Here is a large panoramic team photograph of the 1935 Brooklyn Dodgers taken in Orlando during Spring Training. Some notable players include manager Casey Stengel and the infamous Van Lingle Mungo. Also shown is an little-remembered outfielder by the name of Len Koeneche.
Koeneche had all the promise of the world. He was a former railroad fireman who was a hard hitting left-handed batter. The great John McGraw had paid $75,000 for his services and remarked that he would be a star in the National League. Unfortunately, that was not to be.
By his early 30's, Koeneche found himself in Brooklyn as a failed ballplayer with possibly one last chance. Under Stengel's tutelage he showed the promise of the past, but life has a way of throwing curves. He was unceremoniously demoted near the end of the '35 season. The exact reason is not well know, but some say it was due to his constant drinking. Others say that the disappointment of the season caused management to lash out against him. Whatever it was, Koeneche and some teammates were sent home mid-season, and boarded a plane in St. Louis for home. He never made it back.
With whiskey bottle in hand, he and a couple of teammates decided to drink their problems away, and before their stop in Detroit Koeneche had become violently drunk. He started a fight with another passenger, and had to be restrained. In Detroit he was taken off and allowed to sleep in the terminal. Once he woke, the still drunk ballplayer chartered a flight to Buffalo, and that's when events turned for the worse.
Now over the skies of Toronto Len Koeneche had became a madman. He tried to wrestle control of the small chartered plane. A fight ensued. Soon, a fire extinguisher was used against his head; causing a cerebral hemorrhage. That evening over the peaceful skies of Canada, Len Koeneche was dead. The pilots emergency landed on a race track, and were immediately charged with manslaughter. At trail, they were acquitted of any wrongdoing due to a self defense argument.
It is not known if his drunken stupor is to blame for his actions, or if this was a veiled attempt at suicide. As Gary Joseph Cieradkowski notes in his excellent biography:
All that remained was a grieving widow, a fatherless daughter and one heck of a story that became a classic of baseball lore.

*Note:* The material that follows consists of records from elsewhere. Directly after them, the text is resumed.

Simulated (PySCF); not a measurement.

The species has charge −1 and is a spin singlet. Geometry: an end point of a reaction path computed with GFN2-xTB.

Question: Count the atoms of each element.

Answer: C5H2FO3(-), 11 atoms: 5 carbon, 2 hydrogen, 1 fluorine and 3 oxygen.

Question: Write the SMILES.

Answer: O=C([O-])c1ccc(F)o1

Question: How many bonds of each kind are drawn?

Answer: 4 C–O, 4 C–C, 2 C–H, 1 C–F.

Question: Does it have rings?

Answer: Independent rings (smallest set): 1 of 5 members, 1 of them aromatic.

This next panoramic photograph is of the 1955 Brooklyn Dodgers. Fortunately, this team doesn't have the morbid story of the '35 team. Instead, this Brooklyn club won their very first championship.
To finish on an even better note, featured below is Gil Hodges official wedding photo. It came directly from the Hodges family. Standing next to Gil is his best man and teammate Ralph Branca.